3-4. You don’t need sync write for torrents. Regarding the recordsize, it depends on the size of the files. I would personally go with 1-4M for big files. Also, zfs (just as any CoW filesystem) is not very well suited for torrents. Although, your separate SSD pool for active downloads should help.
For an all flash pool, suppose there might be a use case where a sVDEV is useful (tiers of flash speed) but for your average SOHO application, I see little to no benefit.
SLOGs speed up sync writes (especially for HDD-based Pools) and should feature power loss protection. Hence the use of Optane, battery-backed RAM, and like solutions. For an all-flash SOHO system, the use case seems remote.
If a SLOG is indicated due to database integrity and like reasons, then you’ll have to pay some big bucks for a SLOG that can keep up with an all flash array. More likely than not, a SLOG would slow a multi-VDEV flash array down, rather than up.
In other words, unless you have a specific need for a SLOG that you can articulate, chances are that you don’t need one for a large, all-flash array.

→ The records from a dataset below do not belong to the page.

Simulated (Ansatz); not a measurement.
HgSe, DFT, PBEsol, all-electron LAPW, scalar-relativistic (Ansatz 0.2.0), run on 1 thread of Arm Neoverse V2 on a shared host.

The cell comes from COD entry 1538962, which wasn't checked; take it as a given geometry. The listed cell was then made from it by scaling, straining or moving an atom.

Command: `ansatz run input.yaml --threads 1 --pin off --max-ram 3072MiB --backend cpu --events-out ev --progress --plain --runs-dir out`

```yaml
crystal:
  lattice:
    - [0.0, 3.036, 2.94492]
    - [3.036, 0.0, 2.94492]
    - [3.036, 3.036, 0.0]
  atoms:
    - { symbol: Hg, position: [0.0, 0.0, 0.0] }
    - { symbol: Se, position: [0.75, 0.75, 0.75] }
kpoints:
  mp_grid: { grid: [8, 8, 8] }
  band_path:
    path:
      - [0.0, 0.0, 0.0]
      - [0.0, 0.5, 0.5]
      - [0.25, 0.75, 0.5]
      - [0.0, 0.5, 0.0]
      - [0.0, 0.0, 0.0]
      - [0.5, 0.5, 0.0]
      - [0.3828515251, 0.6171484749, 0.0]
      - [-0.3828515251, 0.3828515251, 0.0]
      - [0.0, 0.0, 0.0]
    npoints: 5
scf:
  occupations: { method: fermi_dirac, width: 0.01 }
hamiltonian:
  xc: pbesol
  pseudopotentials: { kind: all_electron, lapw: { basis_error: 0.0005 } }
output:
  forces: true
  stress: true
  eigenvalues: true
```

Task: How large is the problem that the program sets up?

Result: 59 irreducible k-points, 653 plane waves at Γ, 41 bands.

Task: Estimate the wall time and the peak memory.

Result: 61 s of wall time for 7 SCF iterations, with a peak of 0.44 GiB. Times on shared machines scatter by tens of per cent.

Can’t speak to the torrenting questions because I have zero experience with same. Your pipes to the internet better be fat, symmetric to take advantage of the flash arrays.
Don’t know. I, for one, plan to use lvm with ext4 (in proxmox) for active downloads and then move them to truenas. Somewhat similar to your setup, an ssd-pool should mitigate the fragmentation issue. However, I still didn’t migrate my transmission setup from the old ext4 NAS.
Also, there are claims that with recordsize>=1M, fragmentation would be no issue. I’m interested in the topic myself and don’t have a solution.
TBH, torrents are the last thing you want sync writes for. They even have a built-in checksum for mitigating all sorts of outages and data integrity issues…
I have a similar setup implemented, a 4 NVMe pool in Raidz1, you don’t need any special setup, I have 2x qBittorrents instances running (over a 10Gbe network), and they hardly tickle the pool.
The question is where are you going to run the qBittorrent application.? One of mine is running on a Ubuntu desktop, and it uses a lot of CPU resources, whereas the other which runs in an LXC container with web access hardly uses any CPU.
I also use the same pool as my Windows MyDocs & Downloads storage, and as an iSCSI storage, and I’ve never noticed any slowdown in disk access.